A corporate landlord tried to evict our client nine times because, in their view, he doesn’t pay enough rent. They’ve told him this on more than one occasion. The eviction applications were based on landlord’s own use – that is, a family member has stated that they need the apartment. 

The tenant lives in downtown Toronto in a neighbourhood that has been gentrified since he moved there 14 years ago. This, in combination with the lack of rent controls in Ontario post -1998, means that the landlord can now rent this apartment for double or triple what the tenant is currently paying.
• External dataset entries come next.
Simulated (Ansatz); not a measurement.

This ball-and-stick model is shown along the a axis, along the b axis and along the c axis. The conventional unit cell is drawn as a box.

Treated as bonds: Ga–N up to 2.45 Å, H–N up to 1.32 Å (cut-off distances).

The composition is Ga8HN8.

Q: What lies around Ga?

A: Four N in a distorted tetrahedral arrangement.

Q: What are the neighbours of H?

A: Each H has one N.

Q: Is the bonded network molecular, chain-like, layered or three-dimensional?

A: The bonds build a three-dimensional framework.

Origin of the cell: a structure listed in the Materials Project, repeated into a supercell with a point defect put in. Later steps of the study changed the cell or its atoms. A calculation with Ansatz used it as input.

At the first hearing in 2002, the Landlord and Tenant Board (the LTB) found that a corporate landlord could not evict for own use as a corporation does not have family members, and the application was dismissed. At the next hearing a few months later the landlord was suddenly no longer a corporation but a person!  The LTB accepted this and granted the eviction application

The tenant appealed this decision to Divisional Court, which found that the landlord was a corporation and therefore the second application should not have been allowed. The Court also found that evidence of gentrification and skyrocketing rents in the neighbourhood were relevant to a determination of whether or nor the landlord was acting in good faith.

The Board rejected the landlord’s third attempt to evict the tenant because the case had already been heard and the landlord should not be allowed to have it heard again.  The landlord appealed to Divisional Court and ACTO represented the tenant.  The court dismissed the appeal and cautioned the landlord that continuing to file applications for eviction was verging on an abuse of process.

In 2009, the landlord filed a fourth application for eviction, saying that yet another family member required the apartment. The LTB refused to grant the eviction application. This decision was not been appealed by the landlord.